LwIP seems to be pretty much only free TCP stack that is used everywhere. Most of the uc vendors integrate it, mbed integrates it, etc. As with all bare metal and resource-optimized code, there can be issues when going to the bare minimum and running in low-memory conditions etc. For example, messing with buffer pool sizes can give you configurations, where there is not enough memory to work after some conditions and everything goes bad.
The performance depends a lot on what configuration is the stack used with. How many RX DMA buffers, how much memory for buffer pool. Increasing TCP MSS gives good results on throughput, but takes again much more memory and memory is one thing that uc-s typically lack.
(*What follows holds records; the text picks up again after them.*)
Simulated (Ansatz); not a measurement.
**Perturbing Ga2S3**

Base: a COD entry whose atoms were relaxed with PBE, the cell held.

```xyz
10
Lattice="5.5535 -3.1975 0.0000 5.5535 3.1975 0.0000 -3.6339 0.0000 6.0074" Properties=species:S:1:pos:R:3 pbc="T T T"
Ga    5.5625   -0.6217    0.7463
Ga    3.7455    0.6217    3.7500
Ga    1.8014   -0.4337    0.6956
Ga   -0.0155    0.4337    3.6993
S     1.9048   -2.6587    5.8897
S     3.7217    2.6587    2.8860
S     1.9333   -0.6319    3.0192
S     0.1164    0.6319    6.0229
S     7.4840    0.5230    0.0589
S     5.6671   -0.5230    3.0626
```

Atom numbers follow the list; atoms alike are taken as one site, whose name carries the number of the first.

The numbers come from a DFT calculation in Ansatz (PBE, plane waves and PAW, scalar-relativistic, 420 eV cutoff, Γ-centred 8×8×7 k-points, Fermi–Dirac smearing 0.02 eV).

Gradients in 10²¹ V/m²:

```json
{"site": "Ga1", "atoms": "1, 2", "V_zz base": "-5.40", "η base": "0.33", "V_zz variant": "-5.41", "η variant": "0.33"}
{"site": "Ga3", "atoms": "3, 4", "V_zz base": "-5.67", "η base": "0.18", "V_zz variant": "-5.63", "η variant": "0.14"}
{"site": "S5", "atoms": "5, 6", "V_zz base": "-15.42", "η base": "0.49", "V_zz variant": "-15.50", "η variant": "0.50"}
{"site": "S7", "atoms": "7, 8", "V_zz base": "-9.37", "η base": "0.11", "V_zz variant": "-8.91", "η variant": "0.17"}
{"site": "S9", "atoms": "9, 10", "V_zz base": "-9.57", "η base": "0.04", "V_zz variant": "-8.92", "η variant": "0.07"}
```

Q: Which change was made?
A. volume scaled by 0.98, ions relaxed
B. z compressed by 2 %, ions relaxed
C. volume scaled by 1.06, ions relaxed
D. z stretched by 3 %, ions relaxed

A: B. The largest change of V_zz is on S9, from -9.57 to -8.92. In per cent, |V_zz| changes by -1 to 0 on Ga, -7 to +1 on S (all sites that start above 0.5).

Probably most of the issues happen in user code, because implementing a service on top of raw api can have quite lot of pitfalls. For example, proper handling of TCP abort (abort can come at any time, including before accepting connection etc). It took me a lot of debugging and testing to get everything right (espescially when programming a multi-connection service having quite high throughput). Another possible issue is a out-of-memory deadlock when the application gathers a lot of incoming data and does not free it until it gets a buffer to send out reply, but the memory is stuck in the incoming buffers. So definitely programming network stuff on embedded bare-metal platforms is much more difficult and error-prone than on desktop os-s.
A quirk i've patched out of lwip is the tcp out-of-memory connection priority handling. For some reason, they implemented it in a way, that in out-of-memory condition new incoming connection with SAME or higher priority is preferred. This means that if another connection comes into the same service and the system is low on memory, the previous connection that is being serviced is killed and buffers released. At some point, nothing gets done anymore, because services retrying will kill eachother. This happens in very low memory implementations only. After patching it out, my HTTP/1.0 server is able to respond >400 connections/sec of dynamic JSON system status on 48MHz STM32F107.
Pricewise, the STM32F107 + KSZ8081 has really good value and it is hard to beat; at the same time it still is cortex-m3. If it has enough processing power and memory for the task, then use it. I've used LPC1768 (and 69, 7x) too; they are also very good chips, better in most of the aspect, but not in the same price league as F107. If the product is higher volume and/or price sensitive, this can be a deal breaker. If your budget allows for higher end micro (for TCP, RAM memory is the first thing you run out of), go with it and don't waste your time trying to optimize and slim down everything. If you're planning to migrate down to F107, better start with F207 or F407 and then you can later on use the same know-how, tools and code on F107. Afaik, NXP does not have pricewise anything close.